There is a basic misunderstanding. Those members like
chain etc. belong to the singleton object
Function, not members of “Function types” as you interpreted.
In the REPL you would use them as:
Welcome to Scala 3.1.2 (11.0.15, Java OpenJDK 64-Bit Server VM).
Type in expressions for evaluation. Or try :help.
scala> val f: (Int => Int) = x => x * 2
val f: Int => Int = Lambda$1295/0x0000000840689040@70c56434
scala> val g: (Int => Int) = x => x * x
val g: Int => Int = Lambda$1313/0x00000008406b3840@269c7104
scala> val h = Function.chain(Seq(f,g))
val h: Int => Int = scala.Function$$$Lambda$1426/0x0000000840740040@73aae7a
val res0: Int = 16
As far as I can tell, the syntax in the “Tour of Scala” works, so I’m guessing you were mixing
Function into it somehow.
I don’t think anyone would define functions by directly using types like
Function2[...]. At least I’ve never seen it outside of some academic explanations. These are all underlying implementation details of how Scala desugars our “normal” definitions. If I understand correctly (someone can correct me if I’m wrong), whenever we define a function value, Scala compiler creates an anonymous class instance that extends the appropriate trait
FunctionN depending on the number of arguments… but nobody should bother to know that! It’s all hidden from us for good reason.
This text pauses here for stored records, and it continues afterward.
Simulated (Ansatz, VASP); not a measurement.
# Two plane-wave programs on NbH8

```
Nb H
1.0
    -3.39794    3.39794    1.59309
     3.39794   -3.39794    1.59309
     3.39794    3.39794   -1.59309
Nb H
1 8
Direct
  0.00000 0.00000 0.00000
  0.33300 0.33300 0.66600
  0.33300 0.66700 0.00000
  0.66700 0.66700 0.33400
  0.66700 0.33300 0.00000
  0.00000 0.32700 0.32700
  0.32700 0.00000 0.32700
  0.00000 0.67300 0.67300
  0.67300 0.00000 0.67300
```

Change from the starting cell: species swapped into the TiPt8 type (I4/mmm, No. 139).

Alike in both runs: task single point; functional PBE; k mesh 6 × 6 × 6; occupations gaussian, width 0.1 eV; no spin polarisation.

You seem to be making a very common mistake that so many others are making: trying to learn the language from documentation (not blaming you!). Please don’t do that! It’s like trying to learn a foreign language purely from a dictionary. It naturally leads to these misconceptions and makes you lose a ton of time. Documentation should be used for reference purposes only (just like a dictionary).
Instead take an online course or pick up a book. I recommend either “Get Programming with Scala” by Daniela Sfregola, or “Programming in Scala 5th Edition” by Odersky (which explains what a singleton object is in one of the earlier chapters on OOP).